OECD Secretary-General

OECDEurasia@10: Drawing the Lessons, Shaping the Future


Remarks by Angel Gurría

OECD Secretary-General

21 November 2018 - Paris, France

(As prepared for delivery)



Dear Chief Executive, Deputy Prime Ministers, Ministers, Ambassadors, Ladies and Gentlemen:

It is my pleasure to welcome you to OECD Eurasia Week 2018: Drawing the Lessons, Shaping the Future. The presence of so many high-level participants, many of whom have travelled great distances to be here, confirms the importance that OECD Members and our Eurasia partners attach to our growing co operation.


Taking stock of challenges and opportunities

This year marks the tenth anniversary of the OECD Eurasia Competitiveness Programme, which supports the implementation of policies to enhance competitiveness, improve the business climate and facilitate the transition to market economies.

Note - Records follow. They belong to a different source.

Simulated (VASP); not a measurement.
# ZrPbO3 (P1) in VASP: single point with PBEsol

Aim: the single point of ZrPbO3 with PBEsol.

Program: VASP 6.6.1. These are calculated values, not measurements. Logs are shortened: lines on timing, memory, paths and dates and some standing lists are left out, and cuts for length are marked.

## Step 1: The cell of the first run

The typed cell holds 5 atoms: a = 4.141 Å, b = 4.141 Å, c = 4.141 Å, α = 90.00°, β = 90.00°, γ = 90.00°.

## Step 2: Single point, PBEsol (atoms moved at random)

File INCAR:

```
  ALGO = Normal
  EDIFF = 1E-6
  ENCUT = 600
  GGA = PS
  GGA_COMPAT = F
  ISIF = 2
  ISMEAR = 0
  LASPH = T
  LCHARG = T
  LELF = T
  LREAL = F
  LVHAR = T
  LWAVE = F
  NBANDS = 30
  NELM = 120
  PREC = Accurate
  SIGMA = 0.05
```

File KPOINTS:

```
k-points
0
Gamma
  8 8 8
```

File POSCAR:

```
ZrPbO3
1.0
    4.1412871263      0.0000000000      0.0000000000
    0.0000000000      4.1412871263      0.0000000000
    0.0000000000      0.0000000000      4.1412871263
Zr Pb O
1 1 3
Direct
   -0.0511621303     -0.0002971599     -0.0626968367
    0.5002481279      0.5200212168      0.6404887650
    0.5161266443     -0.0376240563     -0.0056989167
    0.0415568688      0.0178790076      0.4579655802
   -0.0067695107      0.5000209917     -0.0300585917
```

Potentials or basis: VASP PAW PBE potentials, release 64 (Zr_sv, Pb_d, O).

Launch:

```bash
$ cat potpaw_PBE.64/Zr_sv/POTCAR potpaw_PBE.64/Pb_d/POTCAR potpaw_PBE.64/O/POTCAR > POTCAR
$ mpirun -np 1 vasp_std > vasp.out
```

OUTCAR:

Interestingly, the Programme was born on the eve of the global financial crisis, which marked the start of a very difficult decade for the Eurasia region and the world. While Eurasia countries weathered the immediate effects of the crisis relatively well, they have not been immune to the wider impacts of weaker global growth and external shocks, including lower commodity prices and the conflict in Ukraine.


Aggregate growth in Eurasia slowed from just under 8% on average in the decade before the crisis to around 3% in subsequent years. Unfortunately, slower growth has also meant less inclusive growth. Before the crisis, the incomes of the bottom 40% of the population rose faster than the average in almost all Eurasia countries. However, this trend has not been sustained as growth has slowed. Most jobs in Eurasia countries are still in very low productivity sectors, while the leading sectors – especially resource extraction – are capital intensive and create little employment.


Despite this challenging context, there are many reasons to be optimistic about the future! Growth has been strengthening across the region, and could reach 4% in 2018. We continue to see significant reform progress, as governments work to create more favourable environments for entrepreneurship, investment and innovation.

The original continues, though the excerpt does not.